Buying a home most likely will be one of your biggest purchases, and that’s why the decision to become a homeowner should be very personal one.
The timing should be determined by your own particular situation and finances and never because everyone else around you is doing it. Though I understand the temptation!
Below are the big questions to ask yourself first so that you’ll know that you’re ready and confident to start the home-buying process and understand the responsibilities of being a homeowner.
- Can I Afford It?
You’ll need to consider several factors when answering this question so that you don’t end up “house poor” when buying.
The immediate costs of purchasing a home will be the down payment and closing costs. And after you’re a homeowner, you’ll need to afford the monthly mortgage payments and other expenses, including the upkeep of this home.

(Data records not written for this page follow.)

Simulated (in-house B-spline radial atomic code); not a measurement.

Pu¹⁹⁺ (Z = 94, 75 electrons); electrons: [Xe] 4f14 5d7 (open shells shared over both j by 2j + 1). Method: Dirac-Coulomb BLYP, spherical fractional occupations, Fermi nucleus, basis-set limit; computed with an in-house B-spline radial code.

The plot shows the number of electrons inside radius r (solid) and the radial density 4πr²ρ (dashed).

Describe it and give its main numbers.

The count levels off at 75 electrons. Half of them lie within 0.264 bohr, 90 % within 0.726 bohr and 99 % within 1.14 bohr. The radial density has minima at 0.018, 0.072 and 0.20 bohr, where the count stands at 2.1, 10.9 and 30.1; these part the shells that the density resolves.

However, there are programs for first-time buyers that can help lower both your monthly payments and any cash required upfront. Make sure you understand any options available for first-time buyers that can make buying a home more affordable. I can go over any federal and local programs that you may qualify for as a buyer.
Depending on your particular situation, you could put as little as 3.5% towards your down payment. You do not need to put down 20% to buy a home; and typically with your first home, it’s not the best idea to put so much down anyway.
Your closing costs will be around 3% of the purchase price. Again, there are first-time buyer programs and grants that can help reduce these costs.
Understand that on top of your mortgage payments, you’ll also need to pay for condo fees (if any), insurance, and taxes once you own a home. In addition, you’ll need to cover your utilities and any home maintenance or repairs.
It’s important to start planning and budgeting now if you want to become a homeowner. And together we can go over how much you would ideally like to pay each month for a mortgage.
Once you decide what your monthly payment and down payment amount should be based on your particular desires, then and only then, should you start looking at homes in a certain price point. This is the best way to stay within your comfort level and not be “house poor.”
- How is my credit?
It’s important to take a look at your credit score and history as soon as you start asking yourself if you’re ready to buy a home. You want to know exactly where you stand when it comes to qualifying for certain loan products.
Ideally, your credit score should be at least 680. The higher your credit score, the better the loan products and interest rates will be available to you. You are consider less of a risk for lenders!
There are steps you can take to improve or repair your score, which is why taking a look now is a good idea to give you time. Plus, if there are marks on your credit history, you should look into each one, double check for accuracy, and then take action if there are any mistakes or credit fraud involved.
- Am I planning to stay put for the next 3 to 5 years?
If the answer is yes, then most likely, buying now is a solid financial decision since that’s usually the amount of time to gain equity in your home. It’s also helpful to find out what is your break-even point to see how long you need to stay in your home for it to be worth it when compared to renting. I can help you determine this answer when looking at homes.
- Am I ready to take care of a home?
Being a homeowner means maintaining a home and budgeting for its costs. Even if you don’t know everything about how to take care of a home before you buy, don’t worry, everyone has a learning curve! You can educate yourself for any DIY work and/or hire professionals when needed.
As long as you stay on top of seasonal maintenance and any repairs, you can avoid costly damages and maintain the value of your home. That’s very important to keep in mind since your home is also an investment. So make sure you have the time, the commitment, and the money to handle the responsibilities of being a homeowner.
Once you ask yourself the questions above, you’ll have a better idea if moving ahead is a go or if you need more time to prepare. The best advice to keep in mind is that the answers will always depend on your personal plans and circumstances. If you do decide to buy a home, do it because it makes sense for YOU and your life over the next few years, not because the news or your friends say you should.